Prosecutors said Elliott was obsessed with Gragg and killed Finch to win her love.

Finch was shot three times, and Thrall was beaten before being shot several times in the face and chest while her two boys, ages 4 and 6, were upstairs in the couple's Woodbridge town home. Gragg's children were not at the house at the time.

Elliott admitted being outside the house, saying he was spying on Finch trying to catch him doing anything that would make him an unfit parent. Police found his blood on the backyard fence.

Two separate juries convicted Elliott of the killings. A 2002 verdict was set aside because a juror discussed the case outside of the court. He was convicted again a year later.

Elliott claims his trial lawyers were improperly restricted in questioning Gragg, who testified for the prosecution.

Gragg denied any involvement until five months after the killings. After police told her she failed a polygraph test, Gragg implicated Elliott and said she hadn't come forward before because she was afraid of him. Elliott's lawyers were not allowed to ask her about the failed polygraph test, which they claim in his appeal would have showed her "bias and motivation to lie." She was never charged in the case.

Elliott's attorneys did not return telephone messages and e-mails seeking comment.

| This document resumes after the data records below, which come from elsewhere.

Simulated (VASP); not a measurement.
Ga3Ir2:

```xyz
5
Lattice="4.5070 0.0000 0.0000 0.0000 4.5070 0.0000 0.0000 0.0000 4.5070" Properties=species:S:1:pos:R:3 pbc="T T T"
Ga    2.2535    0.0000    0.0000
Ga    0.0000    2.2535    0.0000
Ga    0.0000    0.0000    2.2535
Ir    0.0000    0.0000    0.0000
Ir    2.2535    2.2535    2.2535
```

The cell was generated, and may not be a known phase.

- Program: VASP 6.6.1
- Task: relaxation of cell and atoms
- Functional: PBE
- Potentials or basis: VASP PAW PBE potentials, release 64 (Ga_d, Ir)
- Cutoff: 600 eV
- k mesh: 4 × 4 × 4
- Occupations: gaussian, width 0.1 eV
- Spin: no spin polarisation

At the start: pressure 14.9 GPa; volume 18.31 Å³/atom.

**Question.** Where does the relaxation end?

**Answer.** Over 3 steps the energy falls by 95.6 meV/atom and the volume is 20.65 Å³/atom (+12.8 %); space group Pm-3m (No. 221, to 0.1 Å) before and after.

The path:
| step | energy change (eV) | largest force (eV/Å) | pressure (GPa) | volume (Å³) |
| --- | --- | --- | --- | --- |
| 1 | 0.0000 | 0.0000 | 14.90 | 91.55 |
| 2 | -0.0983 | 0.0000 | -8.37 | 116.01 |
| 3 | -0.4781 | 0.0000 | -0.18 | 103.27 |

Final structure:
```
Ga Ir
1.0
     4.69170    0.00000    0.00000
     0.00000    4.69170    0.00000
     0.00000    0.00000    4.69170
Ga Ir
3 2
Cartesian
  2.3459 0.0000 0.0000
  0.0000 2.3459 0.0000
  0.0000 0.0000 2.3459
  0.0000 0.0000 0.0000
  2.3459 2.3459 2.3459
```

If Elliott's execution goes as scheduled, he would be the 105th person put to death in Virginia since the U.S. Supreme Court reinstated capital punishment in 1976. Virginia ranks second only to Texas in the number of executions since then.

The last Virginia inmate to chose electrocution was 27-year-old Brandon Hedrick, who died in 2006 for raping and killing a young mother. Kaine gave him up until the last minute to opt for lethal injection, but he went forward with electrocution.

Of the 35 death penalty states, only seven Southern states still allow electrocution. Two others allow it only if lethal injection is deemed unconstitutional.

Nebraska was the only state where electrocution was the sole method until its Supreme Court ruled the method cruel and unusual punishment in 2008.

Elliott would be the first person electrocuted in the U.S. since June 2008, when James Earl Reed was executed in South Carolina for killing his ex-girlfriend's parents.